The Greeting Card Association (GCA) expects approximately 1.6 billion Christmas cards (both boxed and individual cards) to be purchased in the U.S. this year – reflecting the continued strength of the Christmas card category and the cultural significance of this important holiday tradition among consumers.
Sales for individual Christmas cards, which are generally selected for just one recipient, are increasing year-over-year. Nearly 160 million individual Christmas cards are anticipated to be purchased this year, generating some $427 million in sales from individual cards alone (not including boxed card assortments). As people’s busy holiday schedules sometimes cause them to miss the window for boxed-card buying and sending, they still may want to send cards to close family members and friends, so they hand-pick individual designs for a smaller group of recipients.
Boxed holiday card assortments continue to have very strong sales as well. The combination of the “billboard” packaging and value pricing that typically equates to less than $1 per card makes boxed cards very attractive for the value-oriented consumer. Decorative packaging that helps “romance” the holiday occasion and differentiates the product from look-alike boxed cards may be contributing to sales as well.
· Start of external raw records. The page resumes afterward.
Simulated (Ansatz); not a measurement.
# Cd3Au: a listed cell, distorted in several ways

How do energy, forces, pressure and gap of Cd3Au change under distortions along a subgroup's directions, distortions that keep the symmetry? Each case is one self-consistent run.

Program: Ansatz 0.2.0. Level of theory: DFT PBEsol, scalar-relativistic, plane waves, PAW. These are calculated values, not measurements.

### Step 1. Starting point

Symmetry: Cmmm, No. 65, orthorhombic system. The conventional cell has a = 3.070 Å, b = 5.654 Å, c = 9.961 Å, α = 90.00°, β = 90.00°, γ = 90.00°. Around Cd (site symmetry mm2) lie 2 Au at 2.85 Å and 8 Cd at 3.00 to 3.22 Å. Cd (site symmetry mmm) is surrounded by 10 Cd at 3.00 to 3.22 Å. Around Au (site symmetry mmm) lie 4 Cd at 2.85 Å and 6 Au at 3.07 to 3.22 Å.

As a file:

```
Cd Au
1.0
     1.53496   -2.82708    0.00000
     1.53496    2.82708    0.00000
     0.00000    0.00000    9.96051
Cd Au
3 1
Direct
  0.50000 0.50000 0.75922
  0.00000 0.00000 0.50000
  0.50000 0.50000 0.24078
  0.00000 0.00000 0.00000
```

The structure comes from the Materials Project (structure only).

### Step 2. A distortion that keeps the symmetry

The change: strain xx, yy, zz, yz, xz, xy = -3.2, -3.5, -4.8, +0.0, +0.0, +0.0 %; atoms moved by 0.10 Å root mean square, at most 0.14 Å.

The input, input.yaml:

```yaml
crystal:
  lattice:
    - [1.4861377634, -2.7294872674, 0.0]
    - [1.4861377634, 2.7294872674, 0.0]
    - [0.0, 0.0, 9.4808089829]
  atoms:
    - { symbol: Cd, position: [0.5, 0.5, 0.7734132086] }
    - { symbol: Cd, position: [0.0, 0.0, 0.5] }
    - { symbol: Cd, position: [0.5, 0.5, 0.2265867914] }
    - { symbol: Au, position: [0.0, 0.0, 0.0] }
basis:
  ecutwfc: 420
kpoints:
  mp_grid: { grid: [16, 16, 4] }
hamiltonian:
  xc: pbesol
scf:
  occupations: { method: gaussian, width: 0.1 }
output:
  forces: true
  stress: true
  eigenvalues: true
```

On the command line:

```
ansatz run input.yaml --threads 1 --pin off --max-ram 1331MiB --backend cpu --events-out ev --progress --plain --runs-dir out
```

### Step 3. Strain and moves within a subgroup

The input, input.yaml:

Christmas is the number-one card-sending holiday in the U.S. (followed, in order, by Valentine’s Day, Mother’s Day, Father’s Day and Easter). Seasonal cards account for approximately half of all greeting cards purchased in America. About half of all card buyers purchase at least one individual Christmas card – with a 50/50 split between male and female buyers, and about one in four being from the Gen Y/Millennial demographic. Among card buyers who sent holiday cards in 2011, slightly more than half gave a card to someone whom they did not give one to in 2010, namely friends.
According to GCA member American Greetings, based in Cleveland, OH, upcoming holiday card designs focus on the warmth and happiness of the Christmas season, incorporating techniques and technology that make them festive, fun and eye-catching, with plenty of sparkle and shine. American Greetings says that red is red hot this year – evoking a universal feeling of nostalgia during the holiday season. Some cards include symbolic elements, such as Christmas trees and Santas, that clearly announce the presence of Christmas and evoke happy memories. Verses center on the nostalgic, warm and positive nature of the season, with messages that send wishes of love, peace and joy for the season.
GCA member Hallmark Cards of Kansas City, MO, sees design directions ranging from familiar traditions expressed through authentic photography or silver and gold burnished metals in exquisite patterns with hand-lettered calligraphy, to reinterpretations of holiday icons in “techno-dazzle”-inspired futuristic palettes and finishes. Many cards this year serve multiple purposes as well: mantle-worthy designs so intricate they are part of the home’s holiday décor or double as ornaments to hang on the tree; recordable keepsakes to keep a loved one’s voice and cherish year after year; magnet cards to display on the refrigerator; even “countdown” features to entertain the little ones eager to mark the days until Santa’s arrival.
Other Christmas card trends for 2012, shared by GCA member Leanin’ Tree of Boulder, CO, include elements of personalization – from adding a photo to creating a personalized message; symbols and messages of peace; inspirational and encouraging verses; value-added embellishments such as glitter, foil, die-cuts, three-dimensional shapes, music or sound chips; decorative and keepsake boxes; and the addition of a more contemporary palette using turquoise, bright green and purple, as well as shades of pink or magenta.
Christmas cards made in the USA will be a top trend sought by consumers this year, according to GCA member Masterpiece Studios of North Mankato, MN. Regional greetings – depicting images highlighting the sender’s geographic location – will also be more prominent, as will the usage of the “Merry Christmas” sentiment, although there is still a need for “Happy Holidays” and “Season’s Greetings” messaging as well.